Millie Jasper, executive director, HHREC, explained that the program would further the mission of the HHREC by laying the foundation to encourage students to become “upstanders” rather than “bystanders.” The two main themes of the institute, “respecting the individual” and “how to be an upstander,” were established by the keynote speaker who addressed the importance of confronting prejudice and discrimination. Through activities and small group workshops facilitated by middle school teachers and high school juniors and seniors who have participated in the HHREC Human Rights Institute for High School Student Leaders, the two central themes were developed through activities and discussions.

An “upstander” is “someone who recognizes when something is wrong and acts to make it right. “When we stand up for what is right, and do our best to help support and protect someone who is being hurt, we are being socially responsible,” Jasper noted.

With a brief introduction of the keynote speaker by Julie Scallero, co-director of education, HHREC, side doors opened into the room and Ol’ Bess, an 18th century tavern slave, slowly ambled into the room. Dressed in typical slave garb, with a yellow apron atop her blue and beige dress, a white hat was balanced jauntily on her head. Shuffling into the center of the audience, Ol’ Bess looked from one student to the next. There wasn’t a sound in the room as the students were trying to figure out who this person was. Suddenly, Ol’ Bess erupted into a song, singing a gospel tune, getting louder and louder, electrifying the room. It was amazing to watch the students as they clapped and sang along with Ol’ Bess. Every eye and ear was focused on this “slave lady.” Everyone wanted to hear what she had to say.
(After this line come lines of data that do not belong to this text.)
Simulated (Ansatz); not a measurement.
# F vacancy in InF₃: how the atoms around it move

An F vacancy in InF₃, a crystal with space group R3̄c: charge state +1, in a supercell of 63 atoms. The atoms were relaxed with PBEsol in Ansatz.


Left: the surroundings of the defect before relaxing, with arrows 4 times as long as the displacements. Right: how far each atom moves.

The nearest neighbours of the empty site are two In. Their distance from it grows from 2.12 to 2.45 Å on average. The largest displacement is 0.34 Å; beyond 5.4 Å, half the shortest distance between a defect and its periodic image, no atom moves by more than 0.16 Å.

Ol’ Bess spoke for about 45 minutes, talking about slavery and her family, in slave-language cadence, sobbing as she recalled the challenging life she led. She spoke about slaves being considered property. She spoke about human rights. She spoke about respecting one another and the need for all of us to look out for each other, since we’re all part of one big family. Ol’ Bess challenged the students to be proactive, to recognize and respect differences, to confront prejudice and discrimination. The effect was mesmerizing.

Ol’ Bess concluded her tale by slowly turning around, taking off her white hat, facing the audience with a wide grin on her face and, in perfect English, inviting the audience to meet the real Sheila Arnold, a professional actress and storyteller. Asking the audience for questions, students addressed Ol’ Bess, asking about her children and her experiences with her “master.” With a background steeped in history and as part of History’s Alive! Presentation series, Arnold continued to share her knowledge of American history.

Commenting on their experience at the institute, students provided their thoughts about what they had learned. One student said, “Two important things I learned were that people should always be kind and tolerant of others and that we should always take a stand against discrimination.” Another commented, “I learned that you should respect yourself and others, how to be an upstander, and everyone is unique in their own way...It [the Institute] helped me learn how to be an active leader.”

A participating teacher shared, “This is a powerful and much needed event for today’s youth. It provides students a platform to discuss and strategize ways to bring awareness to their schools on the topics discussed—Respecting the Individual and How to Be an Upstander. We have to continue to expose our students to difficult conversations.”

Charged with returning to their schools to share their experiences with their classmates, these student leaders were being trained to promote human rights and proactive behavior within their respective environments.